This novel by Micaiah Johnson is set in a future version of the earth where the technology exists to visit other versions of the earth. But it's only safe to visit other earths where you parallel counterpart does not exist, which makes multiverse travel best suited to those from more vulnerable communities. Cara is one such person. She survives in only a few of the hundred of earths that are close enough to visit, so she's kept busy traversing to other worlds, pulling what data she can and returning to the comfortable apartment she's received for her work.

Cara mostly keeps to herself, flirting with Dell, the woman who runs the technology for all her journeys, and sometimes visiting her family outside the prosperous city where she lives. And she hopes to keep to her work long enough to earn the status of a citizen. But all that changes when a trip goes wrong. And then so much more happens.

I liked how this book kept throwing me for a loop. I was never entirely sure what to expect from it as the plot develops and secrets continue to be revealed. I've been impatient this year with books that don't have enough story, and this was bursting with story. Story to fill a couple of worlds.

It would be tempting, I think, in a book about multiverses, to spend a lot of time looking at different permutations of how the world could go, but Johnson wisely focuses on just two, with references here are there to other possibilities. Her interest is more in how the existence of other worlds affects the people in the primary world of the book (Earth 1). Cara herself thinks a lot about what is essential to her identity across worlds (and sometimes makes wrong assumptions). But her life is mostly grounded in the book's primary world. For other characters, the other worlds are sources of knowledge or power. And for many, they just exist, not meaning much at all, because survival in their current world is enough to think about.

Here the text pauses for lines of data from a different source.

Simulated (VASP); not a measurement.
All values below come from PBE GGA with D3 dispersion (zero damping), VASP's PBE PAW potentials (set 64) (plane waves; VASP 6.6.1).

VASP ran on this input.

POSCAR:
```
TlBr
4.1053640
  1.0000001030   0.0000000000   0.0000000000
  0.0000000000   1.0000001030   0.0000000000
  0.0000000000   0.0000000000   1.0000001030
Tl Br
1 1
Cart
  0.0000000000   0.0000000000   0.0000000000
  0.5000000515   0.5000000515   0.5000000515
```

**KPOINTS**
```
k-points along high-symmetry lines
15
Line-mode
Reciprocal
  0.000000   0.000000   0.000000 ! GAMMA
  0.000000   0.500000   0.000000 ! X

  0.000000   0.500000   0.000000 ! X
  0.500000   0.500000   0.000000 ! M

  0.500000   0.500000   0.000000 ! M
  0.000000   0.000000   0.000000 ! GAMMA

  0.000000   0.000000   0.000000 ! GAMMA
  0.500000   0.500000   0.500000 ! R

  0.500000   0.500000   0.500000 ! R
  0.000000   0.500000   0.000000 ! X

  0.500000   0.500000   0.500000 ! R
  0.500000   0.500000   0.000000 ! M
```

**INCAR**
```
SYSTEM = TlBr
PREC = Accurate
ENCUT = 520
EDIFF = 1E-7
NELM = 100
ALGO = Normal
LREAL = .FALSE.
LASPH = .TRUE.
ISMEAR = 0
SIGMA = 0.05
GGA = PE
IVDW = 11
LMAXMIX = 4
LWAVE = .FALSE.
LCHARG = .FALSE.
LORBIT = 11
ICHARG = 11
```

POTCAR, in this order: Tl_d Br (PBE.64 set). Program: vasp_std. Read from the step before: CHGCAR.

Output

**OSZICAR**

The book is very much interested in questions of class and power, and how they drive people's decisions and development. Because the science of the book only allows people to visit worlds that closely echo Earth 1, class tends to be fixed across books, although different individuals may have more or less power from one world to the next. Similarly, people tend to have relationships with the same people across worlds, although the nature of those relationships can vary. It's a little unsettling to see just how much is fixed between one world and another, although I supposed a really big difference in societal structure or character relationships would just cut a world off from being accessible.

At any rate, the point of this book is not the degree to which the multiverse theory works. It's more about the people existing in the multiverses and what they can and can't do about their situation. And watching how all that plays out is exciting.